AWS Cloud Enterprise Strategy Blog

We All Start Somewhere

I began my career as many do in technology, as a developer. I delivered SaaS solutions to simplify how our customers used our products at CIGNA and to increase the effectiveness of automotive dealership digital marketing and operations at Dealer.com.

As I began to lead teams, my foundation as a software engineer helped keep me grounded in delivery and focused on ways to optimize delivery for our teams. By keeping my perspective of a software engineer I was able to focus on making our engineers—our most valuable company resources—as productive as possible. It’s no doubt that this perspective and approach directed our journey.

In March of 2014, the private company Dealer.com (where I was CTO) was acquired by the public company Dealertrack Technologies. A year and a half later, now as CTO of Dealertrack Technologies, we were again acquired, this time by Cox Automotive. We quickly went from a private company operating in a portion of the automotive industry to the full-blown leader with solutions across nearly every category.

Cox Automotive acquired Dealertrack Technologies for over $4 billion, the largest acquisition by Cox Enterprises[1] to date. It was a big move for Cox Automotive as they set out to change the way the world buys, sells, and owns cars. The company knew, as did the industry, that combining solutions from over 20 brands and over 40 acquisitions—including Autotrader.com, kbb.com, Manheim Auctions, and the largest dealership website provider and credit application network—was sure to create the much-needed change the industry yearned for. Our customers and consumers demanded a simplified car buying process, increased transparency, and a more collaborative, enjoyable experience. Changes only a provider like Cox Automotive could deliver.

At Cox Automotive, our mission was clear. We had to integrate our products to simplify dealership operations and the consumer experience while unifying our companies, people, and software. We had to transform ourselves while we worked to transform the industry. This change had to be done correctly and it had to stay focused on the right outcomes. For technology, this meant we had to create an environment where our scrum teams could be their best. We had to provide unifying technology, process, tools, and skills while removing as many delivery and operational barriers as possible. We were like many enterprises facing digital transformation: change or die. We chose change and off we went.

We began by tackling our delivery approach, creating a technology strategy, and embarking on a journey to transform our culture. It was a tall order with a lot of moving parts, and it required us to be decisive and move swiftly. Time was of the essence!

Enter AWS

There are so many complexities involved in transforming a technology organization. While you can certainly exchange your datacenter for a cloud provider, if that’s the only change you implement you’re missing out on so much…and so are your customers.
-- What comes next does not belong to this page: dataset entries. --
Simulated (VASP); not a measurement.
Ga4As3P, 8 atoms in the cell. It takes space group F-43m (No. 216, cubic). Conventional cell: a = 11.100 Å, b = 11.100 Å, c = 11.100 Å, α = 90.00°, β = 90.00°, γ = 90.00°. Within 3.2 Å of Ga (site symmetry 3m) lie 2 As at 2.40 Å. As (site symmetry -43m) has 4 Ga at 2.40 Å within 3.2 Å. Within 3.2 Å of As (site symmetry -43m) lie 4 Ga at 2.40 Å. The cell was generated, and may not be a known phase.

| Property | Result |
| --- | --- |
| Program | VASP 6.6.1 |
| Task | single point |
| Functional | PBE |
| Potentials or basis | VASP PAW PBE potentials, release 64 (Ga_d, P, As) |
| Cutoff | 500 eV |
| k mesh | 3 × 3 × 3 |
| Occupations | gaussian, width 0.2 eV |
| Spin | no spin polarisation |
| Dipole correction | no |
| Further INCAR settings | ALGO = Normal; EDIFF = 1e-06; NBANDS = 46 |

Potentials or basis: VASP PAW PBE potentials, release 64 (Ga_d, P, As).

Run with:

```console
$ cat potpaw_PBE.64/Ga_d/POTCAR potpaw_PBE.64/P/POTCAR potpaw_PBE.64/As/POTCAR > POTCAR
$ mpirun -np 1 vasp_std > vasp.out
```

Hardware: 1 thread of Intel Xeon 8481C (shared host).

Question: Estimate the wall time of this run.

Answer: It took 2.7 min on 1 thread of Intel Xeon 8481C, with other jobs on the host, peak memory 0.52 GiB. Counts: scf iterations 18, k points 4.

I’m sure you’ve heard comparisons of the evolution of the cloud to that of the energy industry. Just as electricity is available when you need it and you only pay for what you use, so are cloud services. However, I have noticed that many people gloss over the revolution embedded in that simple comparison. As a result, I spent time at Cox Automotive talking about the history of electricity, from water wheels to private power plants to today’s public utilities. Think about all that we now take for granted in our everyday experiences. How much of what we accept as commonplace would exist without the mass adoption of public utilities and electricity? Think about all the jobs, businesses, industries that are only possible because of the availability of low-cost electricity. In the culinary industry, we can thank electricity for enabling the creation and mass adoption of appliances, restaurants as commonplace, culinary schools teaching a wide variety of techniques, and the reimagination of the home kitchen. Now, think about what the cloud, offering the same availability and consumption model (in many cases better consumption models), will create.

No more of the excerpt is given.